Joni Mitchell Is Singing in My Head
It's hard to leave off Obama and the rest of Washington for the day. Have you been following these incompetents trying to figure out the budget and debt? The message about cutting spending that we sent in Novem-ber 2010 seems to have gone unheard. Guess we'll have to send it again in 2012.
But let's instead turn our attention homeward this week and focus on the bucolic little slice of heaven we call Pinehurst, Southern Pines and Aberdeen.
Every day, I see contractors I don't recognize shredding the Sandhills' fabled longleaf pine for another development, apartment complex, wider road or new golf community. Then Joni Mitchell starts singing in my head.
They took all the trees and put 'em in a tree museum,
And then they charged all the people a dollar and a half just to see 'em.

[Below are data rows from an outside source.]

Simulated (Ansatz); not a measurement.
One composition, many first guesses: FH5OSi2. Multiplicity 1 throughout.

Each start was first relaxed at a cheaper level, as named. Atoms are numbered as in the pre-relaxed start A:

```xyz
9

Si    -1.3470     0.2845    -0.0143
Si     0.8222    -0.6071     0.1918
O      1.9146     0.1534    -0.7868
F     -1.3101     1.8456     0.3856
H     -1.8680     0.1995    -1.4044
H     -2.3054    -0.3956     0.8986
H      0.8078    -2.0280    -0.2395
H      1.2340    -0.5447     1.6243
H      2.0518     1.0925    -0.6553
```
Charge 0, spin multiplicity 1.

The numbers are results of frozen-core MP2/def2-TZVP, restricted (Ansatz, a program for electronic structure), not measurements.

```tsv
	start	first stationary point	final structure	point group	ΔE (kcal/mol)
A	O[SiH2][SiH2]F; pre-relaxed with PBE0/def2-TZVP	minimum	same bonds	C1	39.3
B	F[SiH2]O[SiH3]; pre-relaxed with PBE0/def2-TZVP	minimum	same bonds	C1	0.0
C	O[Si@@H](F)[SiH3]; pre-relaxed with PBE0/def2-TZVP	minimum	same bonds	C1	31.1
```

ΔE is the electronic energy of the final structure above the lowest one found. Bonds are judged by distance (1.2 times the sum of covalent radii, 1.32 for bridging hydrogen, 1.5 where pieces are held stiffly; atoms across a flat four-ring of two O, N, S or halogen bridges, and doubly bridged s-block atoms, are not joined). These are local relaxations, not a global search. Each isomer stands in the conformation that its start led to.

Don't it always seem to go
That you don't know what you got till it's gone?
They paved paradise and put up a parking lot.
I'm told by those who know a lot more on the subject of development than I do that you can't stop growth. They must be right, because there are more bulldozers and logging trucks around these parts than I've ever seen before.
Seems strange because the country's broke, the state is broke, every other house seems to be for sale, and job growth is stagnant at best. Who are these developers? Where's the money coming from, and where are all the people not living in all our empty houses who are going to move into all the new living space?
The theory must be that if you build it they will come. They certainly came to the place my family moved out of, and we fled because the bucolic suburb of quaint tree-lined streets and family-owned businesses became a sprawling rat race of malls and double-lane gridlock. It's gotten 10 times worse since we left in 1995.
All they talk about back there is how long it takes to get from point A to point B, and no one wants to get in their car because they know they're just headed off to sit at idle in a traffic jam.
When I visit, a brother or sister will pick me up at the airport and off we'll go on an odyssey of lefts, rights and U-turns that run through neighborhoods I never saw when I lived there. I ask, where the hell are we going? They tell me it's a shortcut to avoid traffic. These poor buggers drive countless miles away from their intended destination because they know that 20 miles out of the way is better than not moving at all.
Is this a picture of our future? It sure looks like it, and the kicker is, it doesn't seem to be what the majority of the people in this community have said they want.
They aren't the most scientific polls ever taken, but have you seen the two poll questions asked by The Pilot on its website having to do with the proposed Tyler's Ridge development? They went 5-1 and 4-1 against, respectively. Those are big margins.
And what of the Southern Pines Long-Range Plan? A lot of effort, money and time went into this important document, and residents played a key role in its development. Even a cursory read of it, and you'll gather that there is deep public concern about preserving the historic, rural charm and quality of life that we've come to love about our community, even as it recognizes the pressures of growth.
You will read over and over again words like sustainability, esthetic quality, responsible growth, limiting sprawl, low density, open spaces, protect, enhance, natural environment, compatibility, historic, stewardship, sensitive development.
With respect for our Town Council and the pressures it faces regarding growth, our Long-Range Plan is a wonderful and comprehensive piece of literature that outlines the way our community wants to manage growth in a sustainable and controlled way. I hope attention is being paid to the intent of this document when votes are cast on controversial developments.
Don't it always seem to go that you don't know what you got till it's gone?